All around me, a thousand people sway and sing along, eyes fixed on the man standing onstage alone, with just his old Gibson and a harmonica. Janis Joplin made this a blues song when she made it famous, because every time she opened her mouth blues came out, but coming from Kristofferson the song is more straight up and down, a country song. The fact that his voice is not great has always been its greatness. Like the voice of his Texas compadre Townes Van Zandt, Kristofferson's never quite seemed to take flight, but his being stuck down here with the rest of us mortals made him that much more one of us. It's a voice held together by scars, and the songs that he made up out of his imagination always had the benefit of being founded on some kind of truth, like that voice in your ear you just know is right.
Kristofferson will tell you the same thing. One day he stepped up to the first tee of Willie Nelson's nine-hole golf course, out west of Austin. Driver in hand, slick cowboy boots on his feet, Kris promptly sliced one into the woods.
"Nobody ever accused me of being a golfer," he said.
"No one ever accused you of being a singer, either," Willie replied.
Tonight's his last date in the States for a while—who knows when he'll be back? This show is actually a political benefit, with the proceeds going to local sustainable-agriculture causes and to the support of industrial hemp. But there are no political speeches from the stage, and something as prosaic as politics might just ruin this moment, anyway. And that would be a terrible shame.
"Freedom's just another word for nothing left to lose, and nothing ain't worth nothing, but it's free… ."
Beside me, a couple hugs close. The woman reaches up to wipe a tear from her cheek. She turns to the man and smiles sweetly. There is something almost unbearably intimate about this setting and something almost unbearably vulnerable about the man standing up there by himself.
It's not the way he looks, because he looks great. Kristofferson's in black and wearing the same pair of cowboy boots he's worn for thirty years. He still has the lean flanks of the boxer he was coming out of Brownsville. His cheekbones, cut from granite, are tight-wrapped in the kind of wrinkles you get from laughing hard for a long time. As he's aged, his eyes have receded deeper into the geology of his face, deep-blue pools set back in a way that makes you look at them more intently. And the surest sign of his years is in his voice: The deepest baritone will erode to a higher pitch in an old man, and so it is with Kristofferson, whose voice has gone a bit feathery now. You might say that his voice has finally caught up to his words.
The man is seventy-seven years old.
"I'd trade all my tomorrows for a single yesterday… ."

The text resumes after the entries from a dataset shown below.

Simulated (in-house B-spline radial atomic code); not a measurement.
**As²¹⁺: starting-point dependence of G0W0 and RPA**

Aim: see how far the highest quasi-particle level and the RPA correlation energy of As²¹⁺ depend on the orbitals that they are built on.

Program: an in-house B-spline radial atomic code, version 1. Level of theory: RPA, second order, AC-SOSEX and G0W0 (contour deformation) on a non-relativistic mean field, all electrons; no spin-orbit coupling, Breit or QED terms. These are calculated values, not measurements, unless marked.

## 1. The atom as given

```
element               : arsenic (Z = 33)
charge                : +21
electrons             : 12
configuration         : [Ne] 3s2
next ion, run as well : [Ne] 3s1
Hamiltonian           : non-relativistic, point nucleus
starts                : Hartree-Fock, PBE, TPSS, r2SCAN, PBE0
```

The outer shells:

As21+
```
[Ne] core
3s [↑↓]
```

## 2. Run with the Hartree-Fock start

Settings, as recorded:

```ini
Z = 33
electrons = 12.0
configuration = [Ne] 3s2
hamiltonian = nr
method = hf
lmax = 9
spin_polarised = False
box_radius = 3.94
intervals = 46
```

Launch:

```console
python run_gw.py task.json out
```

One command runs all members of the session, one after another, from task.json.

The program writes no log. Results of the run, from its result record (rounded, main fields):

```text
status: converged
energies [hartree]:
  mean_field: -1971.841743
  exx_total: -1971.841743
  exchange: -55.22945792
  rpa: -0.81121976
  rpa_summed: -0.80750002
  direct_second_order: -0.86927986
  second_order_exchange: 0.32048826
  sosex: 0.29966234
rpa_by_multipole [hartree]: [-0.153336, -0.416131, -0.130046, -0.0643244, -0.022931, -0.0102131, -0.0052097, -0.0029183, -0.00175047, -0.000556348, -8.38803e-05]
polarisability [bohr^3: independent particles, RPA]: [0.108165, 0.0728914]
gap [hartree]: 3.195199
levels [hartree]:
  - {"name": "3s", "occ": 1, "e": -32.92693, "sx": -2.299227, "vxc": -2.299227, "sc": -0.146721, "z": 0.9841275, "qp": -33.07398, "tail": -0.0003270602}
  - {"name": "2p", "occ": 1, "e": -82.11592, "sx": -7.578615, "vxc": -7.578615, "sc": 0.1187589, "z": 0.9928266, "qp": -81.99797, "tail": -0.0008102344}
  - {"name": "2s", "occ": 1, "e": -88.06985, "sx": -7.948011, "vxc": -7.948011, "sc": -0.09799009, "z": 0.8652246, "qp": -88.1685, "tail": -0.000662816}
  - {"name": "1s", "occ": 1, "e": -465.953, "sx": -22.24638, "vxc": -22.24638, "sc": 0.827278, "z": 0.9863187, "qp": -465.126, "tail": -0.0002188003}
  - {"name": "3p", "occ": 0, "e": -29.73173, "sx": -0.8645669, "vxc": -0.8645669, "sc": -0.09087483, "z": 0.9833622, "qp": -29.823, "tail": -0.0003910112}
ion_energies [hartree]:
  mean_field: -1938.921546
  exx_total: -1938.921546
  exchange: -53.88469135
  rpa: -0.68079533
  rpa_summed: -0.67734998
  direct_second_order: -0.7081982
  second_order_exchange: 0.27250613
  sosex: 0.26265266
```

These solo performances are still pretty new for him, ever since Steve Bruton up and died, way too young and way too soon for Kris. Bruton was his bandleader and friend for forty years, and when he died at sixty in 2009, Kristofferson decided that he wasn't going to stop performing, he couldn't stop if he wanted to, and that he would just go it alone from here on out. A solo act at seventy-three, still selling out theaters from here to South Africa and Australia and New Zealand, where he's headed for a long spell after he leaves California. He can't perform enough these days, almost as if he has so much left to do and is just trying to get it all in.
His finishes up the song and says a quick "Thank you" before reaching over to change harmonicas. "Me and Bobby McGee" is obviously a sincere experience for the thousand present, and they let him know it, loud and long. Without another word, he starts "Sunday Mornin' Comin' Down," and just like that we are all on that sleeping city sidewalk, knowing what it's like to be alone.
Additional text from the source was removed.